David Longman

Client Delivery Lead

Dave has over 20 years experience working in the software industry across a number of different technical and leadership roles. He has been pivotal in several successful agile transformation initiatives and is a vocal advocate of delivering high quality and easy to maintain code. He has spoken at a number of industry conferences on team dynamics and estimating and forecasting.

In the second of a four-part series, Account Director Dave Longman explores the best approach to forming an estimate. Read article one here.

Understanding how long a single story is likely to take is important when a team is planning work and valuable for product owners when they’re maintaining the product backlog and forming high-level release plans. But what’s the best approach to forming an estimate?

A lot of teams focus primarily on velocity when planning. They look at the average number of points they complete within an iteration and use this to indicate how many they’re likely to finish in the next one. This is a good approach if you need a quick estimate for how much work to include in an iteration, but it relies on all work having its own story point estimate.

I’m more interested in how we can answer the question of ‘how long will this story take?’ without going through the process of estimating the effort at all.

Velocity vs lead vs cycle: understanding the measures

When you’re predicting how long work will take – without focusing on the effort involved – lead times and cycle times become your best friends. These measures are closely related to velocity, but they provide more granularity, which is useful for forecasting.

Let’s start with some definitions, so we’re all on the same page:

  • Velocity
    As I mentioned above, this is a measure of the number of stories or story points are completed in each iteration, which helps estimate how many points a team is likely to complete in the future. For example, if the team generally completes 30 points each sprint, it’s unlikely that they’ll complete significantly more or less in the next one, all other things being equal. Velocity doesn’t care how long the work takes; it focuses solely on how much was completed.
  • Cycle Time
    This measures the time (usually in days) between when the development team starts work on the story and when it’s completed. Cycle time doesn’t factor in how much effort the story was or why the work might have taken longer than usual, and it doesn’t attempt to quantify how good the team is at predicting how much work it can complete. Because it focuses on elapsed time rather than effort, it’s a helpful metric for teams to review over time. Generally, high-performing teams will have lower cycle times.
  • Lead Time
    This is a measure of the time elapsed (usually this is in weeks) from story creation to delivery. It’s a superset of cycle time which shows how long it takes for a new idea to be delivered. A long lead time can indicate that the product backlog is being defined too early, which risks work being out of date by the time the team starts looking at it. There’s a balance between defining work too early and leaving the definition too late, which makes it very hard to forecast a larger programme of work. (We’ll revisit this idea later in the article series.)

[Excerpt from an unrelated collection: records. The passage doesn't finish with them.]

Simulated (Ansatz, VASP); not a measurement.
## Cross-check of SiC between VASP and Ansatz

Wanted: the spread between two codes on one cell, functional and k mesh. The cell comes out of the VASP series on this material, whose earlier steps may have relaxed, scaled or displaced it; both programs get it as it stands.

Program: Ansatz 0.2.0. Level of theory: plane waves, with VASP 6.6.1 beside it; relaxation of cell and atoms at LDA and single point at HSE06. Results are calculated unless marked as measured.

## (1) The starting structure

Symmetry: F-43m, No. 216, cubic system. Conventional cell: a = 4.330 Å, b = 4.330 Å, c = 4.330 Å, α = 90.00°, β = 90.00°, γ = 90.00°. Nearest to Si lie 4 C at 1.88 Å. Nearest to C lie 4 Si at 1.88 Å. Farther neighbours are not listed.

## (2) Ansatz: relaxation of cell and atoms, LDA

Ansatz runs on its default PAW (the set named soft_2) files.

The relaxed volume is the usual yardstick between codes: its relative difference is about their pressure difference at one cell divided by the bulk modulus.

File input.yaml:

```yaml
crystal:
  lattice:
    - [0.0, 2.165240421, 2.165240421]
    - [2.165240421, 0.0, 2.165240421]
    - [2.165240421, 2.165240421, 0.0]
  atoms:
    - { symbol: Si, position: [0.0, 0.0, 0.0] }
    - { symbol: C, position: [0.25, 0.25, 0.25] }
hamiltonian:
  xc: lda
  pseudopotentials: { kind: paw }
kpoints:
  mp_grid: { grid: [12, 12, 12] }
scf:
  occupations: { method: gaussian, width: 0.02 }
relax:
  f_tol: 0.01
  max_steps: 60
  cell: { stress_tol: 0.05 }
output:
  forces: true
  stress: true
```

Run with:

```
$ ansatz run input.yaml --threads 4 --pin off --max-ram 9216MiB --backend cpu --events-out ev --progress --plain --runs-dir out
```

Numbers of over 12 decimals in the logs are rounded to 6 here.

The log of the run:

Cycle time gives the most accurate estimates

To understand how long a story is likely to take, we’re most interested in the cycle time. Looking at lead time is misleading because this includes the delay for prioritisation. If it’s low priority, a story that takes just one day to code, test, and release may have a lead time of many months. And when people ask how long a piece of work will take, they’re usually assuming that it will be prioritised.

While we could simply calculate an average cycle time measure as we do with velocity, it’s more useful if we calculate the frequency distribution instead. This allows us to identify the cycle time in which 80% of a team’s stories were completed.

For this, I like to use the modified Fibonacci sequence to categorise the cycle times. That way, we increase the range as the duration gets larger, which gives us some wiggle room. (These sequences will also be very familiar to anyone who has estimated effort using planning poker.)

When we calculate the distribution, we can create a chart like this:

This chart is interesting in its own right. It shows that this data is very normally distributed, and most stories are completed within three to five days. This may be enough information by itself, but it’s often helpful to also show the data as a table, so the cumulative percentage or percentage confidence is more visible.

In this example, the team completes 79% of its stories in less than eight days and 92% in less than 13 days.

Talking about percentage confidence with the product owner is helpful as it helps us understand how much uncertainty is acceptable. If the story was something with a hard deadline – to comply with a regulation, for example – you may want to plan using a higher confidence level. In the example above, you’d use the <13 days forecast because the team completes 92% of its stories within this range.

If the work’s deadline is more flexible, you may decide to forecast using the <5 day range, because most of the team’s historical work has been completed within three to five days. However, 45% of stories still take more than five days, so there’s a good chance that the forecast will be wrong.

Deciding which range to use all depends on how comfortable everyone will be if the forecast turns out to be wrong.

Expanding your forecast

Using the cycle time like this is helpful when looking at small numbers of stories and particularly useful working with product owners to maintain their backlog.

However, I often find that clients don’t want a timeline for one or two stories. More often, they ask me how long a larger group of stories or an entire project is likely to take. In these situations, I tend to take a slightly different approach to create a forecast – and that’s what we’ll explore in the next article.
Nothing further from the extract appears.